As I clicked around the skill calculator (http://us.battle.net/d3/en/calculator/barbarian) I really really wanted to level up the character and see what kind of synergies I could utilize. And I think I will enjoy the leveling process more now. The D2 skill tree gave two options: 1) Save skill points for later and make a cookie cutter build or 2) Use the skill points now and have useless skills later on. Synergies fixed this a bit but at the same time they limited you even more how to build a good character.
I really like the lack of identify and town portal scrolls/tomes. Those just took inventory space and added nothing to the game once you had your gold income fixed (very very early in the game). Now you have infinite amount of them and they take couple seconds to “cast”. This also prevents the TP abuse.
Really looking forward to this game.
Gosh I loved the Beta. I was invited pre-weekend, and played only the Monk (I didn’t want to tire out of the game before its release). I didn’t enjoy Diablo II as much as Diablo III. I found the gameplay quite interesting. You’re right about the darkness though. I was having trouble seeing things. Still, I can’t wait!
D2 attribute and skill-tree implementation was horribad. The whole point of each stat (str, dex and int) is only to equip gears at a point that vitality is only what mattered. D3 system on the other hand even though it may look simplified makes focusing on building your own “perfect character” more engaging. You don’t have to waste your time weighing if you need points to allocate on strength cause that sweet, sweet cuirass mail armor is useless cause you didn’t meet the STR requirement cause that armor gives you nuff protection to plow through that horde of fetishes.

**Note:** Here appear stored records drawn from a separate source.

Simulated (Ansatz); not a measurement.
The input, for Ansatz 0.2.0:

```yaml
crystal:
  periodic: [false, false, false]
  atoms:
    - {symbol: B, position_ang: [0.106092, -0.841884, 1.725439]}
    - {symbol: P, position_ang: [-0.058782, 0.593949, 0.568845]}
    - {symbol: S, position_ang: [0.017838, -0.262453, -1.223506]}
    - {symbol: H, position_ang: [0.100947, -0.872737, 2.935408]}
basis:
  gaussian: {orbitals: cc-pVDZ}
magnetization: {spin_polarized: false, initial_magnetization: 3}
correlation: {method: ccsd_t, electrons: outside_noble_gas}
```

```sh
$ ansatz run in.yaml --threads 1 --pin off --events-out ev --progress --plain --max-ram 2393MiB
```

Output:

The skill-tree only gives you the sense of accomplishment when you’re level is high nuff. In D3 you can see changes right away even when you’re in the low lv.10s. It gives you the option of playstyle too on the fly so you can adjust you strategy anytime you want or when it seems that things are not working out for you at the moment.
Thank god they revised the TP mechanic cause I don’t like being trolled wit it lol.